Senator JOHNSTON (11:08 AM) —I rise to speak on the Military Justice (Interim Measures) Bill (No. 1) 2009 and the Military Justice (Interim Measures) Bill (No. 2) 2009. The first thing that I would like to do is thank the minister for the expeditious way he has dealt with a very unfortunate and not entirely unforeseen event—the High Court striking down, in the case of Lane v Morrison, the hybrid military justice court that was established in 2007. The minister has been confronted with a very significant problem, given that people have been prosecuted and are suffering detention and that some people have left the service because of charges pursued in the court. The High Court finding the court to be unconstitutional has created, for the Minister for Defence, a very significant difficulty, one which the opposition is very keen to assist him in resolving.

I would like to revisit a little bit of the history here, because the parliament has been very, very clear, I believe. The parliament has sought to set out a path for the Australian Defence Force on this vital subject and has, to some degree, been ignored—not to a great degree but to a degree—and here we are today with the premier judicial court of the ADF having been struck down by the High Court.

We have, in the last decade, observed substantial changes in the administration of military justice in comparable jurisdictions around the world, particularly the United States, the United Kingdom and Canada. Australia has been conspicuous—or had been conspicuous, I should say—in not following the trend. There were very, very serious problems in Australia with respect to military justice. Indeed, many senators know this, having sat through a number of hearings and inquiries over the last seven years since I became a senator. We have seen: in 2002 and 2003, the State Coroner of Western Australia’s investigation into the Westralia fire; the 2001 Burchett inquiry into military justice in the Australian Defence Force; the 2001 Joint Standing Committee on Foreign Affairs, Defence and Trade ‘rough justice’ inquiry; the 1999 Joint Standing Committee on Foreign Affairs Defence and Trade military justice procedures in the ADF inquiry; the 1998 Commonwealth Ombudsman own motion investigation into how the ADF responds to allegations of serious incidents and offences; and the 1997 Abadee study into the judicial system and the Defence Force Discipline Act. They are the principal points of reference in what has been, I think, a very troubled and troubling history of military justice in the Australian Defence Force.

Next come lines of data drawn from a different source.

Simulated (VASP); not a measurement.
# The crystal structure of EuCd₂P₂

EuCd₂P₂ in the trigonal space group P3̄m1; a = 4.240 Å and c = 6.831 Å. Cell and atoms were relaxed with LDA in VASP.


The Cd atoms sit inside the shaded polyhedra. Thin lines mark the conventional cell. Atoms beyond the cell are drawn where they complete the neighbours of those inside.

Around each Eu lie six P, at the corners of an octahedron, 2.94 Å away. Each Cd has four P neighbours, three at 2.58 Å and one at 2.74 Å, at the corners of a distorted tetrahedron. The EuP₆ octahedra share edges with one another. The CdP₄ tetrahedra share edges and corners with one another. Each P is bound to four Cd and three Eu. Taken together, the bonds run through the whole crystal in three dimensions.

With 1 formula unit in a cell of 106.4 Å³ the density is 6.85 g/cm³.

I remember the plight of an SAS soldier who was accused of war crimes. As a last resort and through his own strengths—and, I dare say, experiences—he came before the Senate committee and gave in-camera evidence as to what happened to him, and senators received a very wide-eyed understanding of what perils confront a person who gets on the wrong side of a process that is not equitable or just. We saw the parents and families of suicide victims inside the ADF. We saw the parents and families of those who had been victimised. We saw people who had been the subject of sexual harassment. And so it went on—a very sorry blot on what is an otherwise outstanding Defence Force.

The then Senate Foreign Affairs, Defence and Trade References Committee set about the task of trying to improve the situation. Indeed, in 2005, we set out a number of recommendations, including calling for an independent director of military prosecutions. We made 40 recommendations, and I want to talk about what some of those recommendations were. Recommendation 18 stated:

The committee recommends the Government amend the DFDA to create a Permanent Military Court capable of trying offences under the DFDA currently tried at the Court Martial or Defence Force Magistrate Level.

This was the next recommendation, 19:

The Permanent Military Court to be created in accordance with Chapter III of the Commonwealth Constitution to ensure its independence and impartiality.

  • Judges should be appointed by the Governor-General in Council;
  • Judges should have tenure until retirement age.

So the parliament, including now-opposition senators, took a big, leading role through that committee, trying to chart a proper course so that we too could have someone like—if I can put it in common parlance—Major Mori, who stood up for David Hicks without fear or favour for his own career, because his Judge Advocate General’s Corps was completely separate from the military chain of command in the Marine Corps. Now, we cannot have a Major Mori in Australia, because what this hybrid court sought to do was stay within the chain of command.

A number of senators said to the department, and the government did the department’s bidding, ‘This will not work.’ We put them on notice that this was problematic. You cannot have judicial powers unless you adopt them pursuant to the Australian Constitution. But no; as is common, the Defence Force knew better! So here we are, with the Minister for Defence put in a most invidious position—I have the utmost sympathy for him and again I congratulate him on the way he has shouldered this burden that has been cast upon him—with the mess this has created for people, with penalties that have been dealt out illegally, unconstitutionally.

So it comes to this legislation. Now, the legislation is not perfect, and my good friend and colleague Senator Brandis will take up the cudgels to point to where there is cause for concern. Suffice it to say, this is the best that we could do as a transition. I give the minister my undertaking to assist him in whatever way I and we in the opposition can—and those members of the committee who are still very interested in this area—to assist in formulating a chapter III court that works properly, that is independent, so that we do not revisit this mess.

There are a number of concerns and issues with the method of resolution, none of which we can do much about. We simply offer words of caution. I will say what I am sure my friend and colleague Senator Brandis will say: detention is an area of great concern, as to whether we can substantially adopt what has gone before without acting judicially. So there are very technical issues here, but we want to be seen assisting, certainly not standing on the hose. In closing, the lesson to be learned is that the parliament was ignored and so here we are today.